The game space is not only the canvas upon which a player acts, but a set of constraints or rules which limit what a player may accomplish within its design. Speedrunning is distinct from cheating, in the sense that the speedrunner is not trying to subvert the game’s rules or introduce new supersessionary rules to the game. Success in a speedrun is not determined by achieving victory on the game’s terms, but by how the player prefers some state space in the game. For example: The speedrunner may choose to romance all romanceable NPCs (non-player characters) within their run, rather than beating the game. The player is working within the parameters of the code, but with aspects of it that were never explicitly or intentionally understood in its very conception. They find a sense of positive freedom in choosing how they position themselves against the structures of the game.
The speedrunner runs orthogonal to the game’s design, analogous to how an artist may find themselves positioned against the constraints of their medium, the milieu of the artworld, or society more broadly. While the full extent of these structures may not be known, they are not unknowable, and it is in allowing oneself to be trapped in the play of the game that the artist expresses a cunning intelligence.
Baudrillard famously made the statement that Disneyland existed only to convince us that everything else that surrounded it was real. While his point was that the America which surrounded Disneyland was no less of a fabrication, in the post-digital age, where it seems any reality dreamed of may be manufactured and circulated as readily as any other, would it not be the very material production of the representational order that is closest to the real? The artists in this exhibition all engage in the discursive structure of this hyperreal state, manipulating its rules of engagement as they find them through their own distinctive media and methodology:
Isabelle Frances McGuire works with animatronics, a hybrid form of art and engineering, or “Imagineering”, that Disney pioneered to craft a seamless vision for its theme park experiences. The world of the Imagineer, like the world of a game, exists for the viewer, who is the central premise of a world designed to wrap them in its illusion. McGuire gleefully inverts the techniques of the Imagineer, baring the bones of its construction and making present the Frankenstein amalgamation of cultural and technical detritus from which their magic is drawn.

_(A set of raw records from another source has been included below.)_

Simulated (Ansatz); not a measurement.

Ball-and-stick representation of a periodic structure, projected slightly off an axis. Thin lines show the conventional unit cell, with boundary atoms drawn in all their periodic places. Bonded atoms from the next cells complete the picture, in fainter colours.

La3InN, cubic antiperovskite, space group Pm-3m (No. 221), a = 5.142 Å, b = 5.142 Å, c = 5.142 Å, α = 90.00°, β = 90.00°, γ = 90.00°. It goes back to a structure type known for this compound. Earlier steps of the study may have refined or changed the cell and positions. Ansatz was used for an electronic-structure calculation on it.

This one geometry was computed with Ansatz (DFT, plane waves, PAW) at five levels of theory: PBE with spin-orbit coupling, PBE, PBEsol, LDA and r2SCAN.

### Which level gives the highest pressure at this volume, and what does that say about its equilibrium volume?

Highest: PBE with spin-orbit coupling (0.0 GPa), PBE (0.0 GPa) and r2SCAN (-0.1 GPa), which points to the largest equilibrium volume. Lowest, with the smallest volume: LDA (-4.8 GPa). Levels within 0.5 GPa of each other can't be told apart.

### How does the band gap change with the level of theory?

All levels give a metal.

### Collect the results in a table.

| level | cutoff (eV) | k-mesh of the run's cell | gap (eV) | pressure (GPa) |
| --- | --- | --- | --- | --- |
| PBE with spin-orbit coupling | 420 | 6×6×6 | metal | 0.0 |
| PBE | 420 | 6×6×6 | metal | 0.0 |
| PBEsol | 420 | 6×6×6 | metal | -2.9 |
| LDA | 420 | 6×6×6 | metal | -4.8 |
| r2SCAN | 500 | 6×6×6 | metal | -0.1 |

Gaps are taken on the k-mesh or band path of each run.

Ryan Nault captures digital images of his engagement with the playgrounds of the ultrawealthy on his phone, re-interpreting them into his own oblique and dreamlike allegories. Presented in a uniform format, constrained to mimic the aspects of a screen, his transformation of the smuggled image to panel provides a new means of taking ownership over a world that is not explicitly for him, but that the role of the artist provides a unique portal into.
Liz Vitlin works from a digital archive retrieved from her childhood computer, investigating the world of her lost self. As the child of Russian immigrants, coming of age at the “end of history” and the explosion of a new suite of digital tools, Vitlin not only reconstructs her personal history, but upscales and digitally enhances it. Vitlin deploys the special effects of a future that her younger self and a collapsing empire could not have envisioned, generating documents of the past in the present.
Ellis and Parker Von Sternberg engage the gallery as a game space in its own right – a place where its conventions might be perverted and made to demonstrate the social constructions underlying its architecture. Among other works, they introduce a series of transgressive, but nonetheless ambiguous found images whose establishment as works of art is only generated through the labor and creative choices of the framer solicited to make the works presentable for the gallery.